Even with a light weight hollow core door, there should be framing or something to keep the strike side stable while the door is closing against the jamb. Otherwise the slight vibration by using the door may cause the inside corners to crack. What I do is cut out a section of drywall from behind the area that is covered by the new wall. If the new drywall added to the new wall will have the inside corners taped and finished, it give a lot more room to work with, since the wall is getting mudded anyway.
The cutout section would be in the middle of the height of the wall, a slot cut out about 2' tall and in you case about 4" to 5" wide if you are finishing the corners. With the cutout made, insert 2 pieces of 3/4" plywood approx. 6 or 7" wide by slightly shorter than the height of your cutout. With the cutout in the middle of the wall, slip the first piece plywood in the hole so the bottom is in the middle of the hole, centered left to right over the cutout. Using screws that are long enough, secure the first piece in place through the drywall above the cutout, using a screw set into the face of the plywood to serve as a handle to hold the plywood firmly while the first few screws are set. The second piece of plywood will be set in the same way below the first one you set. By the way, you may need to set the 2nd piece in the hole first since the hole may be too small to go in after you set the first piece.

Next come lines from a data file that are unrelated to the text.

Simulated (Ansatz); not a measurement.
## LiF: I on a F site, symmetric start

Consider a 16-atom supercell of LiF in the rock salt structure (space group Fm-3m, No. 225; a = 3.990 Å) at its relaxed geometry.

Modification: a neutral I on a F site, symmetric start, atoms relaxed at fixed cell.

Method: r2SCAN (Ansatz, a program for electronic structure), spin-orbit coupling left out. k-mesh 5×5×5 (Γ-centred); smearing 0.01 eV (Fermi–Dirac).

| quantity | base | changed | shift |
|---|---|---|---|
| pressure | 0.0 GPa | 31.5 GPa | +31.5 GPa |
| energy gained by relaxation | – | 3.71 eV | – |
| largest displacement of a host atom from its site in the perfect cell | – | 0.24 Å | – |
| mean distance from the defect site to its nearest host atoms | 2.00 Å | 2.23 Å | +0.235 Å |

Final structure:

After the plywood is secure, you can reset the original drywall back in the hole and secure it place with a screw or 2 to act as filler since the long screws that will hold the studs in place will sandwich it all together anyway.
When cutting drywall, only cut as deep as needed to make the cut all the way through. There is no way to know where wire or pipes that may be in the way of your cut path.
You may make a small "inspection hole" about 6" tall to get a literal feel what is inside the wall before cutting any farther.